JPMorgan Chase announced this week it lost $2 billion in six weeks time making bad bets on the derivatives market.
Meanwhile, the so-called Volcker Rule, named after former Federal Reserve Chairman Paul Volcker, is still being shaped by policymakers at the Federal Reserve.
The rule is meant to limit or ban banks making bets on the market with their own money -- what is generally called proprietary trading. The wording for the rule is not in its final form, however. How strongly worded it will be has yet to be determined.
The Fed asked for public comment on the rule and were deluged with criticism from the banking community, The Hill newspaper reported Saturday.
Republicans have also been chipping away at other parts of the Dodd-Frank overhaul bill at the urging of financial industry lobbyists.
But JPMorgan's $2 billion loss, "confirms our view that there needs to be regulation. It shows that if it can happen to them, it can happen to anybody," said Rep. Barney Frank, D-Mass., ranking member of the House Financial Services Committee.
"How many times do we have to be hit in the head with a financial sledgehammer to wake up and realize we've got to take action? The big banks have been fighting Dodd-Frank tooth and nail. … Regrettably, the banks have largely been successful," said Rep. Peter Welch, D-Vt.

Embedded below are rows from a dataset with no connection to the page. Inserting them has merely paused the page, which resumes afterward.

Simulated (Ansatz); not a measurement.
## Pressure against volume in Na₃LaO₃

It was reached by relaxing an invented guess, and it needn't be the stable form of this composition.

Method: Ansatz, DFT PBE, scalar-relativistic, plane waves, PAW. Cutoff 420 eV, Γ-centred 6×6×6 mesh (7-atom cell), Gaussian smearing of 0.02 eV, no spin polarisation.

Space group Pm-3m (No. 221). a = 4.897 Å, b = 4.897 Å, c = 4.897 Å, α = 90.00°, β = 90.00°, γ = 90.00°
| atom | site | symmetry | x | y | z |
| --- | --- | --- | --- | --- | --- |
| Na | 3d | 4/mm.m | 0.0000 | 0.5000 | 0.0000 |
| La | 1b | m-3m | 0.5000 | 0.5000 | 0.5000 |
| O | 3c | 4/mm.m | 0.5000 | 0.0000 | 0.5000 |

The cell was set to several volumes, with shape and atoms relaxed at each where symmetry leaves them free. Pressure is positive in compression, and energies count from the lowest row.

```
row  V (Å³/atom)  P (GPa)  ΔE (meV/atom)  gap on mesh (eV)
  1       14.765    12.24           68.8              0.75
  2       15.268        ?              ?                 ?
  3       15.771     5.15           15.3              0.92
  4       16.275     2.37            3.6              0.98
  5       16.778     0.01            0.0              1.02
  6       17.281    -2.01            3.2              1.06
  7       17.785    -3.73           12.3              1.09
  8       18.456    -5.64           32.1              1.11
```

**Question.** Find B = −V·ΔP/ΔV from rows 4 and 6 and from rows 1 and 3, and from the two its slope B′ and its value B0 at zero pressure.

One of the most prominent critics of the Volcker rule has been James Dimon, chief executive officer at JPMorgan.
But Democrats say the pendulum of public opinion now should favor tougher banking regulations.
Dimon once said Volcker "doesn't understand capital markets."
Frank had an answer to that this week. "I don't think Paul has lost $2 billion recently. He's going to have to stop making cracks about how Paul Volcker doesn't understand the system," Frank said.